Billie Piper in a Jane Austen Drama, with Mummies

Feb 11, 2010 10:53

Or

Mansfield Park and Mummies:
Monster Mayhem, Matrimony,
Ancient Curses, True Love,
and Other Dire Delights
by Jane Austen and Vera Nazarian

Heer in peekturs:



* ** ***

Really wanted to write this recommendation earlier, since I got this book for Christmas, which was really a brilliant present for, haha, a new mummy. Also, I was in no way biased toward the book when I read it (ahemhem). It was the first week of January when I found some time for it (while Jason was still home helping with the baby) and I tore through it, giggling many times along the way, with some loud "a-HA!"s. Few books I've read have played so perfectly like a cinematic experience in my head, and this one stands among them. Yet the depth of the writing still went beyond comedic storytelling (astounding for a book written within a month, if I'm not mistaken). The lead character of Fanny Price is handled with a lot of love and sensitivity (even if she has a bad case of chronic stickupbutt-itis by anyone's standards), and the narrator's voice, well, that alone is worth the price of the book. Other monsters (mummies aren't the half of it) added juicy, unexpected dimensions to the story that surprised in just how well they fit--the end result? I wanted more stories set in this strange world, especially featuring some of the other characters!

Most people are likely to approach Jane Austen's work with some prior experience, positive or negative, even neutral. But I'm certain one doesn't need to be an Austen fan to enjoy MPAM. (I don't really count myself as one, since my response was indifference when I read her in my early teens. I had written her works off as pure romance, but I've seen many readers point out the satire in them. It might have gone over my head then--but not this time or in this version!) My enjoyment of MPAM was greatly magnified for having a good idea of the characters and original story, if only thanks to BBC television (or, er, YouTube). I'll confess I'm partial to screen adaptations of Austen's work--they're always guaranteed soothing entertainment; only minor disasters, and visual cotton candy galore: lovely countrysides, cute guys, quaint costumes and cleavage. What's not to love? And I'd say these adaptations are so ubiquitous as to lend readers good visuals for their own imagining when they're reading Austen. In this monsterized Python-esque take of her work, it's a rollicking mash-up of those, The Mummy movies, and Interview with A Vampire--but good.

So anyway, Rose TylerSally Lockhart Billie Piper was in my headspace while reading this, and the only thing that would have made it better was somehow getting an anachronistic BFG into her hands ala some scifi series season finale. Deftly as this was written, I don't think even Vera could have managed that, but that image is still stuck in my head. And if you get this book and read it, I know you'll have quite the party in yours too. This book is truckloads of fun.
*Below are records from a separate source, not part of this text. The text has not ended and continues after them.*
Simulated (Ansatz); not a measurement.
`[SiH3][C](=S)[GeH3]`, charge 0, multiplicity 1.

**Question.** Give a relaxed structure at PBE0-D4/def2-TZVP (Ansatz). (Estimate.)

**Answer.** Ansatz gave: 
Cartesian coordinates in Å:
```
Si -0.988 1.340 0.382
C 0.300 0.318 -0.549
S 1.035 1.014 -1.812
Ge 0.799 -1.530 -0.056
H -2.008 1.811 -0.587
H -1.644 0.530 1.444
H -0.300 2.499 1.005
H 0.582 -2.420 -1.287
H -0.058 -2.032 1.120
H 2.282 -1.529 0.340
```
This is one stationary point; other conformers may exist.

Last note: I have not read Pride and Prejudice and Zombies, or Sense and Sensibility and Sea Monsters, and browsing the reviews online I doubt I'll get to those--I'd suspected, and various reviews confirm, that MPAM is the best Austen mash-up among the three books to date (Northanger Abbey and Angels and Dragons is due out May 2010). If you need further convincing, know that ordering this book means you'll be supporting a small press, run by Vera Nazarian (norilana) herself, and she could use the financial support--not that this book doesn't more than stand up on its own merits! Do not eat or drink while reading this book, even if you think you're a seasoned reader. The appendices will slay you.

* Does not the first photo make Jane Austen look bad-ass? And no, I don't know where the second photo came from.

** I hope you like footnotes.

*** I hope you really like footnotes. ****

**** I'm calling this one a footsie-note, just because I can.